Well, if chai comes can pakoras be far behind. My favourite used to be bread pakoras. The “besan” coated ones I used to relish “aloo bhar ke”. All these were deep fried and in fact in the good old days it used to be in Dalda or Rath ghee. I recall dalda used to be a yellow colour tin with a few palm trees and Rath used to be a sky blue one with a chariot printed on it. Later they started calling it vanaspati, I couldn’t make out the difference. Much later refined oil came in. Today, if you tell the doctor that I had ghee, he will start looking at his watch as if my time to walk this earth is over.

They say that my dad’s era used to be of desi ghee, my era was of dalda and the present generation are the refined oil kinds. Meaning that all the desi ghee kinds were strong and hard working, the dalda kinds worked hard but the refined oil ones just don’t (pun intended). Never heard my dad or grand dad fall ill or had cold or cough. Their sweet dish used to be a hot cup of sweetened milk with a big spoon of desi ghee and a dash of haldi. Halwa of any kind meant ghee floating on top. “Tarka” meant shudh home made desi ghee ka tarka. Roti always had ghee “chipor” ke.

I remember in my ancestral home town doodh & jalebi made in pure ghee used to be a staple breakfast. There used to be long queues to get that crispy, juicy, entangled piece of sweet. The way the halwai used to “fainto” the milk and jalebi’s together was a treat to watch. The milk used to drop more than a meter and a half & not a drop used to spill. The attraction to eat was not only to do with the taste but the presentation of the milky wonder.

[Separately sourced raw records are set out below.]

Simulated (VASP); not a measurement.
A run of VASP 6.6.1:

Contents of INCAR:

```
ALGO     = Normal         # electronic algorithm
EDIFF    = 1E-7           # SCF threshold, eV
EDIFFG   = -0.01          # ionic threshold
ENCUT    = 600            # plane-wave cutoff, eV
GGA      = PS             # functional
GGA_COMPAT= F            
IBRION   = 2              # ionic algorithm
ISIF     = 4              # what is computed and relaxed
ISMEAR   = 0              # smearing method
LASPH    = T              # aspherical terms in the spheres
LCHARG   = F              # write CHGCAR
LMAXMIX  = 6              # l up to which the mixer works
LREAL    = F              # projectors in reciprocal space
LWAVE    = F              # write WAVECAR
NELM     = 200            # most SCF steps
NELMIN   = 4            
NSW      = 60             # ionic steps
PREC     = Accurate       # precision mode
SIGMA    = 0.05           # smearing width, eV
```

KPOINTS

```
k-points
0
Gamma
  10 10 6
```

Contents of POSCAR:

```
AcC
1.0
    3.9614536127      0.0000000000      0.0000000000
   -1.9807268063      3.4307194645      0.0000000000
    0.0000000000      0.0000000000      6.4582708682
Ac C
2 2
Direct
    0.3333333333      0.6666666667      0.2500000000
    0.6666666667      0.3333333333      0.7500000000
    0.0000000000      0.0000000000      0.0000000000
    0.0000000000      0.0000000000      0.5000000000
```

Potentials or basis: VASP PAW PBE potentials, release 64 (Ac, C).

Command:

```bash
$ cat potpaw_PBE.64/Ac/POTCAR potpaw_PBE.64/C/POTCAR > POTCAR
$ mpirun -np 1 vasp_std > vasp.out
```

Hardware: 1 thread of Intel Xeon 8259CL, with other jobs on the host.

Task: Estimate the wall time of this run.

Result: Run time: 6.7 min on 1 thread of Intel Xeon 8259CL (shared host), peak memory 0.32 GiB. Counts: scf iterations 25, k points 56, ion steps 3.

In Punjab it used to “chola bhaturas”. Deep fried ones in ghee. The small flour ball was pressed and lifted in the palm. Two or three claps of the hands used to turn it into a bhatura. Then with an artistic throw in the piping hot Jacuzzi of ghee with the anti clock wise rotation it used to be chucked in. Swirling and turning as it went down. Before the bhatura hit the bottom of the “kadhai” it used to start rising. A huge sieve used to press upon it. Out of the bubbling ghee used to pop a crispy bhatura which was flipped in style while the next one was thrown in. All of us used to wait for our turn, mouth salivating all this while.

One could never master was the chutney these “rehriwala’s” used to make. Mom could never replicate that taste. Their green and red chutney was different from our home made ones. Everything was served on a “pattal” and licked clean by us. At the end of it asking for additional free chutney was our birth right. The “committee ka nalka” was the only source of water for the burns in the mouth. If we were lucky, it used to be a bottle of “milk badam” or “bante wala soda” from the next thela.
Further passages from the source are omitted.